Commentary

Increasing investment in Japan’s logistics facilities

Change is happening in Japan’s logistics facilities, and good investment opportunities are growing.

June 01, 2023

In Japan, it has been rare for modern logistics facilities to be sold outside of the same group. Development funds and developers in Japan have often sold logistics facilities to core funds and J-REITs within their groups. Opportunities for direct investment without development pipelines have been limited, but that is changing.

Portfolio transactions of modern logistics facilities among third parties have continued in quick succession, improving the lack of investment opportunities in such facilities. Gaw Capital Partners acquired seven properties valued at approximately JPY 80 billion (approximately USD 540 million) from the Blackstone Group in December 2022. Also, Mapletree Logistics Trust acquired six properties valued at JPY 66 billion (approximately USD 500 million) from CBRE Investment Management in April 2023. In the same month, GIC acquired six properties for approximately JPY 100 billion (approximately USD 800 million) from Blackstone Group.

Figure 1: Investment Volume of Japan Logistics Facilities

Source: JLL Research, 1Q23 and 2Q23 volumes are JLL’s estimates

The background of the change is the increasing number of investors with more diversity, as well as the increase in development projects. Until the early 2010s, when few investors were investing in logistics facilities and the liquidity in the investment market was low, it was necessary to prepare exits for developed properties on their own. Both overseas investors and domestic developers formed J-REITs and core funds within their groups. As a result, deals involving completed logistics facilities were limited to in-group transactions. Since 2015, the number of investors has increased, with life insurance companies and pension funds starting to invest directly in logistics facilities. Also, when the logistics facilities investment market becomes more liquid, development funds and developers that do not have an exit within their group can now start projects. Properties developed by them have recently appeared in the investment market.

Another factor is the rapid increase in development projects. As the real estate market for logistics facilities continues to grow at an accelerated pace, the number of development projects continues to increase. In 2023, Greater Tokyo alone is scheduled to complete the construction of 3 million sqm, triple the floor area of 2015. As core funds and associated J-REITs are no longer able to own all completed properties, transactions with outside groups are increasing.

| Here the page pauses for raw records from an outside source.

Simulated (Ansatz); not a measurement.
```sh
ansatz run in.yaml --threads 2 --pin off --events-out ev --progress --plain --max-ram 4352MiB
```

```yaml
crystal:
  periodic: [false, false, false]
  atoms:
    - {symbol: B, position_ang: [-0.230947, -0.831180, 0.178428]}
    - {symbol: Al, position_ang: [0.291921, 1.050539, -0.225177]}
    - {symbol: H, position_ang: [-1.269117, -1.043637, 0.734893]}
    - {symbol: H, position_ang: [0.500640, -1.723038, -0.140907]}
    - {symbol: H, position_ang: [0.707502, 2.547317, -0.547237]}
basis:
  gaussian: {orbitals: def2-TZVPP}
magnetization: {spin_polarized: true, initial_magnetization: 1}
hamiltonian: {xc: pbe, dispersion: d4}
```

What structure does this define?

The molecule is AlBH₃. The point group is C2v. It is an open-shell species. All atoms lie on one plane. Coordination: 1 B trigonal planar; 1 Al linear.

Figure 2: Supply of Japan Logistics facilities

Source: JLL Research, 1Q23

The development of logistics facilities by development funds and developers that do not have exit funds is increasing. In addition, the supply of logistics facilities is increasing investment opportunities for logistics facilities. The properties to be transacted also vary in size, area, occupancy rate, etc., which will provide various opportunistic to core investment opportunities.

Japan is the only country where a low-interest rate environment still exists. As investment opportunities that were rare until now are proliferating, investment in Japan’s logistics facilities will continue to rise.